Marking the Baseball Solstice with a list of Top 10 moments

To mark the Baseball Solstice, I’ve been contemplating the greatest moments in baseball history. A number of these came to mind instantly, a few of them took a bit more prodding of the memory banks.

This list is strictly my own reckoning on this date. Ask me in a few weeks or a few months, and some of the items may change — although the top three to five would likely stick.

10. The Amazin’ Mets win the 1969 World Series. The expansion Mets were a miserable franchise in the 1960s (no comment on subsequent decades) and their defeat of the Orioles was as exhilirating as it was surprising. I should note that I was rooting for the Orioles, yet even as a kid I thought the Mets were quite the story.
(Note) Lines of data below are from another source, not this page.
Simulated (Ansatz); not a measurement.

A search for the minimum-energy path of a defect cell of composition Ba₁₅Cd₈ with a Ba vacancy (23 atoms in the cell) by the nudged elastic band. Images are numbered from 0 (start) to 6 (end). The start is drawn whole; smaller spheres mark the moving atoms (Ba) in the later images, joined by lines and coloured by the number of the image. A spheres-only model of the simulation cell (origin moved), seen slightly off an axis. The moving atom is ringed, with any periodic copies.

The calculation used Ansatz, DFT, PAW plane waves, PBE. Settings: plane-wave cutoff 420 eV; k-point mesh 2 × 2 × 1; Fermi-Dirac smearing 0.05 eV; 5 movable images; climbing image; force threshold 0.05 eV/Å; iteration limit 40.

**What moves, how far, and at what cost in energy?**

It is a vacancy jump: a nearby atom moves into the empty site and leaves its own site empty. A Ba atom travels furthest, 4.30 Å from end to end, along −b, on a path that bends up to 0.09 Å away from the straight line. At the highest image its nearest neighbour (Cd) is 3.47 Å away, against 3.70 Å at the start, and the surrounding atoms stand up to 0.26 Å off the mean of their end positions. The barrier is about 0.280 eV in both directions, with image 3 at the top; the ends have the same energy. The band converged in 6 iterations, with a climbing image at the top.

9. Cal RIpken breaks Lou Gehrig’s record for consecutive games played. Gehrig’s once unassailable record fell when Cal took the field that night, an event that connected the glory days of the past to what was then the present day.

8. Billy Buckner boots the grounder at first base. The Red Sox were oh so close to breaking the curse of the Bambino, and then Buckner let the ball go between his legs. It would be several more years before the Red Sox would finally win their first World Series  since the first decade of the century.

7. The George Brett pine tar bat incident. Never have I seen anything so uproariously funny during a baseball game. Brett charged from the dugout like a demon, screaming bloody murder. Later it came out that Billy Martin had waited for the ultimate moment to call the pine tar violation, which makes the incident even funnier.

6. Who’s On First? OK, so this isn’t a real baseball moment. But Abbot and Costello’s classic routine underscores baseball’s relevance in American culture better than anything.

5. Babe Ruth calls his shot. We know that “Who’s on First” was made up, but the Ruth legend is somewhere in between fact and fiction. That the famous gesture to center field was issued in a Yankees’ defeat of the Cubs in the World Series tells me without a doubt it really happened.

4. Lou Gehrig’s “luckiest man” farewell address. This sad yet sweet moment under the echoing arches of Yankee Stadium is undeniably one of the great ones. It’s a reminder of the nobility of man, and that baseball can break your heart.

3. Roger Maris hits his 61st home run. Through all the relentless pressure he faced, Maris still managed to launch home run No. 61 off Tracy Stallard in 1961. He broke Babe Ruth’s single-season record that day. And he did it witout any hint of performance-enhancing drugs.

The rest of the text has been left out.